"I urge intermediaries to grab remortgage opportunities with both hands in Q2 in what should be, a period of relative calm."
After the final quarterly remortgage review of 2018, the Brexit deadline was closing in, with many people in and around the industry wondering how this impending seismic change may, or may not, impact the mortgage market.
This unease continued well into Q1 with more questions than answers being generated until a ruling was finally made to push any decision back until the end of October to offer the markets a little more breathing space.
When evaluating the remortgage and product transfer sectors over the course of the year, UK Finance predicted that both areas would be as strong in 2019 as they were in 2018, especially with the volume of two and three-year fixed rate products coming to an end. Digging a little deeper into the volume of expected remortgage business, research from Virgin Money suggested that around 750,000 mortgages are due to mature in the first half of 2019. It found that of these, 185,000 are households that will be looking to remortgage for the first time – a 10% increase on the same period in 2018.
In terms of official Q1 figures, there were reported to be 47,400 new homeowner remortgages completed in January 2019, 2.7% fewer than in the same month a year earlier. Remortgaging in the buy-to-let sector saw a similar drop-off in activity, with 15,800 new remortgages, a 4.2% fall from the previous year. While this amounted to a year-on-year decrease, it is worth noting that January 2018 was a particularly strong month, with the highest number of residential remortgages seen in nine years and the highest number of buy-to-let remortgages on record. These figures represented a somewhat muted but robust start to the year and laid a solid foundation for the intermediary market to explore the potential of further remortgage opportunities in the coming months.
Moving into February, according to Money and Credit statistics from the Bank of England, mortgage approvals for purchase and remortgage both decreased in February following steady activity over the previous two months. Approvals for remortgaging were said to total 47,700, below the previous month's figure of 50,400 and the six-month average of 49,500.
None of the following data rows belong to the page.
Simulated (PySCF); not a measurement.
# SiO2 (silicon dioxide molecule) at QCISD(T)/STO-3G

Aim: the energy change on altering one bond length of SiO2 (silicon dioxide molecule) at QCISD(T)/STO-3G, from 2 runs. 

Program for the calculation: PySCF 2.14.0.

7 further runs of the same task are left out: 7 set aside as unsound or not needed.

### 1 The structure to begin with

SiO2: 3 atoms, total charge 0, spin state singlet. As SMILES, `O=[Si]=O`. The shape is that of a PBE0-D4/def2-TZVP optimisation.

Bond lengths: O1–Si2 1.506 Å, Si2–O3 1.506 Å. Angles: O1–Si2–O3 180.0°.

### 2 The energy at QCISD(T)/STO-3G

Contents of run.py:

However, data from UK Finance outlined that there were 18,200 new remortgages with additional borrowing in February 2019, 10% more than in the same month in 2018. For these remortgages the average additional money taken out in February was £52,000. Furthermore, there were 18,360 pound-for-pound remortgages (with no additional borrowing), 7.8% more than in the same period last year. The average loan to value ratio in the remortgaging market was 57% while the average loan-to-income ratio was 2.74. This is considerably lower than mortgages for house purchases which showed an average loan to value ratio of 72% and a loan-to-income ratio of 3.37. Customer engagement in the remortgaging market was said to remain high with borrowers able to access a wide range of competitive products.
Continuing on a positive note, the Moneyfacts UK Mortgage Trends Treasury Report suggested that the motivation for existing borrowers to remortgage from a lender’s SVR is at its highest since February 2008. The data highlighted that two years ago, the mortgage market was experiencing an aggressive drop in rates, which saw the average two-year fixed mortgage rate fall from 2.56% in January 2016 to 2.31% in January 2017. Borrowers who opted for a two-year fixed rate over this period (at an average rate of 2.31%) are likely to revert to a standard variable rate that is more than double the initial fixed rate. This was cited as one of the main factors which will motivate borrowers to look to the remortgage market despite average two-year rates currently sitting at levels slightly higher than during this period of intense competition.
Although there are, as yet, no official figures released for March - in what was considered to be the run-up to Brexit - the market was naturally subdued as many potential borrowers and existing homeowners were, quite understandably, waiting to see what might happen. Although, even during this corridor of uncertainty, here at Barclays, we continued to see strong levels of remortgage business. A further Brexit delay may well prove to be the perfect catalyst for more homeowners to act now and take advantage of what remain highly competitive rates, even at higher LTV levels. With that in mind I urge intermediaries to grab remortgage opportunities with both hands in Q2 in what should be, a period of relative calm.